On the face of it London 2012 veteran, occasional stand-up comic, part-time film maker and Super 8s star Peter Bakare doesn’t lack confidence.

This summer the charismatic 27-year-old graduated with an Animation degree from Northumbria University and represented his country at the European Universities Games in Croatia. And as he prepares for the next chapter in his colourful life story it’s impossible to imagine Bakare harbouring concerns about his future on or off the court. But appearances can be deceptive.

“In truth, when I returned to full-time education after London 2012, I was genuinely worried,” he explained. “I found it extremely difficult starting all over again at university and maintaining the standard I’d reached on the volleyball court. I just didn’t envisage how tough the academic side of things would be.”

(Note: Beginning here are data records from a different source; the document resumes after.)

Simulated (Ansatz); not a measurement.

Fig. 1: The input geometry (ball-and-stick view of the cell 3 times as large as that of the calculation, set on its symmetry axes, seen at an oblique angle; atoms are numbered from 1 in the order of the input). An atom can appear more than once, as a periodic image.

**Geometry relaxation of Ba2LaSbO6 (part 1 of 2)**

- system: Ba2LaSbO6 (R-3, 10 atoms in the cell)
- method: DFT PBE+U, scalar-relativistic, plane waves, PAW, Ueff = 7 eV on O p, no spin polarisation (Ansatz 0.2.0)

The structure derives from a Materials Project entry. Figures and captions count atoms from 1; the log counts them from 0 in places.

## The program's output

Bakare wasn’t alone. Each year hundreds of elite student athletes move into higher education with a potentially daunting double-edged brief: achieve sporting success on the court and aspire to academic excellence off it. But help is at hand. The Sport England-supported Talented Athlete Scholarship Scheme (TASS) offers a lifeline to those individuals determined to succeed on both fronts.

TASS is vital for our pathway as we have no UK Sport funding,” added Volleyball England Talent Manager Adi Fawcett. “It’s essential that we develop any partnerships and collaborations that can enhance our performance pathway. And it’s actually the combination of TASS and the Senior Academies that are keeping the best homegrown players in this country.”

Every year Fawcett and her team identify talented young volleyball players worthy of TASS support. Those athletes are nominated for awards and, if successful, have access to a network of unrivalled expertise. TASS supported volleyball players can access a range of vital services including strength and conditioning support, physiotherapy, assistance with equipment and lifestyle coaching. “The relationship between TASS and Volleyball England is key to the sport continuing to develop post London 2012,” added Bakare. “Volleyball England does a great job in identifying the talent that most needs support and TASS picks it up from there.”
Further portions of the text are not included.